Insights...
Insights & Testimonies
In Vienna, Austria:
What did you get out of the workshop?
~ That I'm more interested in music than I knew.
~ More experience in music. Better feeling for rhythm.
~ That music is a very beautiful thing. And I really love it
~ You are fantastic people and you show your musical competence and we show ours. You learn and we learn.
In Idaho, USA:
What did you get out of the workshop?
~ It's fun if we play all together
~ It is fun and exciting
~ Music is awesome
~ I wish the jam sessions were longer
"It is not a question of suppressing the spoken language, but of giving words approximately the importance they have in dreams." ~ Antonin Artaud, The Theatre and Its Double
...from Participants
...from Spectators
~ "You cannot be too childish." - a Viennese Art Teacher
~ "Your face is an instrument!" - a young man from Mexico
~ "It's hard to practice a language when you have no one to talk to." - a friend in Vienna
~ "[My son] has enjoyed each day - I definitely see that attendance at this program has sparked a desire to learn the piano." - a parent in Idaho, USA
...from Facilitators
In Vienna, Austria:
~ Don't alienate with too much theory. Sometimes people are just looking to sing.

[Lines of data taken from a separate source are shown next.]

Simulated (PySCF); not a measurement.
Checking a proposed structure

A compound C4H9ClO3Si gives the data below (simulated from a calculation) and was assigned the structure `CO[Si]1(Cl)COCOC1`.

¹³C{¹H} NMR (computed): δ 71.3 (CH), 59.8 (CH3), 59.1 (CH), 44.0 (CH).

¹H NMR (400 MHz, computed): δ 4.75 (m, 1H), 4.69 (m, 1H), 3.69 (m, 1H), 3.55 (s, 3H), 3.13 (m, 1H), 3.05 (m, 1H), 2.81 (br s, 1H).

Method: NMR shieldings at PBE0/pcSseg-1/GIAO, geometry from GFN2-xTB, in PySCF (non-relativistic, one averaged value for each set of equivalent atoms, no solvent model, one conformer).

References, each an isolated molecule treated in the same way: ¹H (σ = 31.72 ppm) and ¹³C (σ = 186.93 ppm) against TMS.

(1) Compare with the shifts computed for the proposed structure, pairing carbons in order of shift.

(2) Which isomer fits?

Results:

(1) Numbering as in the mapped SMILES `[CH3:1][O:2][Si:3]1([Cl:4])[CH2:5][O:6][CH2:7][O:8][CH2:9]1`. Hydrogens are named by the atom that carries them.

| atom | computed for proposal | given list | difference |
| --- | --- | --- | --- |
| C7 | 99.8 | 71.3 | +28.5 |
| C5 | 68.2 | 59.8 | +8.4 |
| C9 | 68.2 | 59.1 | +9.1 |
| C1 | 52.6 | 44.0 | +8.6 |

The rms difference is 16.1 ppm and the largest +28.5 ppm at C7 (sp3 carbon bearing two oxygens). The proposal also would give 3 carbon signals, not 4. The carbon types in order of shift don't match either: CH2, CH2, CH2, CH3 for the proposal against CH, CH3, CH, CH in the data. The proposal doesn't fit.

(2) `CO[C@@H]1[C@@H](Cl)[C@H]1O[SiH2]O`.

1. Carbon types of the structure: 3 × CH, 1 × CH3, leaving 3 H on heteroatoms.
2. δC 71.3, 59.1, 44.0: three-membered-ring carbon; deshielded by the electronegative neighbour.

~ "You sing fine, just not enough!" - in response to a student who asked me whether she sings well
~ If you ask a child if they can sing, they'll say "of course!" - but if you ask a teenager or adult if they can sing they say no way.
~ Encourage bringing instruments.
~ Use more bricolage - stimulates extra-box cognizance. Seeing things a different way.
~ Games are essential.
~ Resist the impulse to use more words to be understood, think instead about meeting eyes, creating rhythm, sounds, conversation.
~ Don't be afraid to abandon the strategy. Learn what to do from the questions present.
~ All stories are important.
~ Fake singing is real singing.
~ Allow talking only if someone really wants to talk. This means they want to communicate and it should be allowed.
~ Human beings are drawn to music in the same way we are drawn to light.
~ Usually a table or a porch is the best place to sing together.
~ Listening with your eyes makes everything better.
~ Oftentimes when you make a person aware of the thing he does naturally, it comes unnaturally.
~ Just when words get in the way, Begin Singing.
~ In most places, I reckon music isn't taught - it's just learned.
In Pakse, Laos:
~ Instruments should be available - people enjoy just holding and touching them.
~ Pop music is a "gateway drug" to more critical listening - let them learn the songs they want to learn, not the ones you want them to learn.
~ For guitar students - play a different instrument while they learn chords - forces listening.
~ For piano students - teaching modes helps enormously with teaching other major scales.
~ On Piano: Teaching black keys encourages use of the Pentatonic Scale, common to Asian, African, and Celtic folk music...
~ The pentatonic scale is comforting and familiar.
In Spokane, WA, USA:
~ In general, who I am is much less important that what we're doing.
~ Oftentimes, the worst troublemakers are the most musical, creative, and daring.
~ Taking non-verbal suggestions from participants enhances participation.
~ The groove is a critical lifeline.
~ Establishing a non-verbal relationship with people using music is very similar to establishing trust with a dog or a child - but where the dog brings you his toy, a choir will ask if they can sing you their song.
~ An average person is much more rhythmic and musical when he is detached from his exhibitionism.
~ Everyone is a participant, even if they only watch. Spect-actors (Boal, 1992).
~ In jamming, familiar melodies are also improvisations.
~ If their foot is broken, they have hips.
~ Patterns are powerful because they're simple.